Awesome
shavar - a service that speaks Google's safe browsing protocol
For more information on safe browsing and the wire protocol this code speaks, see:
https://developers.google.com/safe-browsing/developers_guide
Running locally
For dev testing, create and activate a virtual environment:
virtualenv -p python3.7 shavar
source shavar/bin/activate
Install the necessary dependencies:
pip install -r requirements-test.txt
Run code style check:
flake8 --exclude ./shavar/lib,./shavar/bin,./build,./deactivate,./.local
Run unit tests:
nosetests -s --nologcapture ./shavar/tests
Configure for running locally in a development environment:
python setup.py develop
Run the service locally:
pserve shavar.testing.ini
By default the service listens on port the loopback interface, port 6543. If you want to change this, modify the values in the INI file's [server:main] section.
Configuration
The shavar service serves changes to a set of hashes of canonicalized URLs. Basic configuration consists of specifying the names of the lists to be served and a section for each of those lists declaring at least the two minimum required configuration directives for each list. Read shavar-server-list-config for more examples of Shavar configurations.
Since the tracking protection files (AKA block lists and entity lists) are hosted in S3 by shavar-list-creation, your Shavar dev environment will need to setup AWS keys to retrieve those files. For more information on configuration for boto
see:
https://github.com/boto/boto/#getting-started-with-boto
When an update is needed on a tracking protection file, Shavar responds with a CDN link to download the latest files. You will need to setup a CDN in front of your S3 bucket using AWS's CloudFront. For more information on setting up CloudFront on your S3 bucket see:
A commented example configuration:
[shavar]
# A newline separated list of the lists to be served. The names given
# here will be used to locate the list specific configuration stanzas
# elsewhere in the INI file.
lists_served = mozpub-track-digest256
moz-abp-shavar
moz-bananas-shavar
# The default protocol version to speak. As yet, we only speak version
# 2 of the protocol even though it has been superceded by Google.
# Default value: 2
default_proto_ver = 2.0
# The root directory for the data files for lists if absolute path names
# are not provided in the list specific stanzas. Not necessary if you
# provide absolute paths.
lists_root = tests
sentry_dsn = ""
# The DSN from the "Client Keys" section in the project settings in Sentry
sentry_env = ""
# The environment to use for sentry, e.g. dev, stage, or prod
# This is the public host and scheme to reach the service
# like https://shavar.stage.mozaws.net
# when not provided, uses X-Forwarded-Host then fallsback to HTTP_HOST
# and X-Forwarded-Proto for the scheme
host = shavar.in.production.mozilla.com
scheme = https
[mozpub-track-digest256]
# The type of list data that will be shipped. Presumably this has some
# greater impact on the client side but as yet, it isn't used for much
# other than making sure the list's name and type match.
#
# The technical difference between the shavar and digest256 list types
# is that digest256 formatted lists use the entire 32 byte SHA256 hash
# in the list data while shavar formatted list only send the first 4
# bytes of the 32 byte hash. The client then queries the service if it
# encounters a match for a given hash prefix(the first 4 bytes) to
# retrieve the entire hash for a given prefix.
type = digest256
# URL or relative path to the source data for this list. Possibilities
# at the moment include:
#
# relative/path/to/the/file
# /absolute/path/to/the/file
# file:///absolute/path/to/the/file
# s3+file:///s3_bucket_name/s3_key_name_which_can_include_slashes
#
# In this usage, "my_s3_bukkit" is the S3 bucket name and
# "faux/path/to/file/moz-abp-shavar.data" is the full key name. This
# just permits slight simulation of a file name.

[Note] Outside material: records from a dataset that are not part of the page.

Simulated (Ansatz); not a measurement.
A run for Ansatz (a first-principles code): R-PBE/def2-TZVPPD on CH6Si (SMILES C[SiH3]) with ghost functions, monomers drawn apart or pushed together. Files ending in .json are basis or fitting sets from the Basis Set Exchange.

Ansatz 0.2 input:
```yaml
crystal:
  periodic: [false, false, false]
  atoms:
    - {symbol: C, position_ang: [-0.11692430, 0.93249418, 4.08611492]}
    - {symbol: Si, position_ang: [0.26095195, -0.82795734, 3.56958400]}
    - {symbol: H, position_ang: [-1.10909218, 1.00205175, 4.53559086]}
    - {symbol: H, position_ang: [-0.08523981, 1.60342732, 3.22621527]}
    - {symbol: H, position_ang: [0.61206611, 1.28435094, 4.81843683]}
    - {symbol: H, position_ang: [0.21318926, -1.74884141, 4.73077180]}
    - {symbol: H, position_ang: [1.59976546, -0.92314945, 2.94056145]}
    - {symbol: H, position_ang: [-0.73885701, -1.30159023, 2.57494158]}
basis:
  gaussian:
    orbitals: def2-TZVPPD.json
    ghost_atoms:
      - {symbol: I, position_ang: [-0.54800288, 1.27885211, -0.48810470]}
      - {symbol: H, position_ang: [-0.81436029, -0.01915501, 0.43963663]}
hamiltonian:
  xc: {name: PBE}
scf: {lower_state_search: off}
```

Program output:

source = s3+file:///my_s3_bukkit/faux/path/to/file/mozpub-track-digest256.data
[moz-abp-shavar]
# Firefox currently (as of 2015-07-13) allows digest256 lists to get away
# with breaking the safe browsing wire protocol slightly. The protocol
# actually states that the service's response to a client request for
# updated data be formatted as a list of URLs to data files to be
# downloaded.
#
# With Firefox, digest256 changes can be served inline in the initial
# response. Naughty Firefox. No cookie.
#
type = shavar
# delta_chunk_source is part of the unit test suite and should always be
# available to test against.
source = shavar/tests/delta_chunk_source
# As a result of this use of URLs(referred to as redirects in the protocol
# specification document given at the top of the README), it is necessary
# for the service to know where the data files will be publicly reachable.
# This setting provides the base URL that, when combined with the path
# portion of the URL given in the `source` directive above, will be the
# redirect served in the response.
#
# Best practice: make sure it ends in a /
redirect_url_base = http://localhost:6543/data/